There is a fascinating study that just came out and I recommend you taking a read at the summary article here. You will find that it highlights and debunks some common myths regarding the spirituality of the emerging adult generation. I wanted to key in on one of the myths (after the jump):
Myth 2: Emerging adults reject their parents’ religious influence.
As children approach the teenage years, their parents anticipate conflict. Because many parents worry about dragging their teens to church against their will, many resign themselves to parental irrelevance. Yet Smith and Snell find that most emerging adults fall into their parents’ religious patterns one way or another. Still, parents are slow to realize they need to change how they relate to foster maturity and independence.
“So just at the time when teenagers most need engaged parents to help them work out a whole series of big questions about what they believe, think, value, feel, are committed to, and want to be and become, in many cases, their parents are withdrawing from them,” Smith and Snell lament.

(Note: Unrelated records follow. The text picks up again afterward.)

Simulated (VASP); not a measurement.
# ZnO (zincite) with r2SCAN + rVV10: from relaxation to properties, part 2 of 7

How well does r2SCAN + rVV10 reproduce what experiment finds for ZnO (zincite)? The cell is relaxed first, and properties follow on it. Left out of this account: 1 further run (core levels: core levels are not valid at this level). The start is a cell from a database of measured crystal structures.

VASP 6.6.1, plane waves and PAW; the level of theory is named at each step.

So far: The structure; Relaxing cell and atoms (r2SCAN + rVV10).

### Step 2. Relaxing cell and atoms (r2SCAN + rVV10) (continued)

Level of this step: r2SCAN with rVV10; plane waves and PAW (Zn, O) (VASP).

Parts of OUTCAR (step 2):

Consider what this means. Instead of walking away from your kid during their teen years to “give them space” you need to engage with them on an even deeper level. To do so though requires that you are willing to begin the process of seeing them as peers. At this time in their lives they don’t need you hand holding, coddling, or preaching at them. They need you to engage them as you would other adults and talk with them about where they are in their journey and come alongside them in it. Finally, they need to see you living out your faith authentically.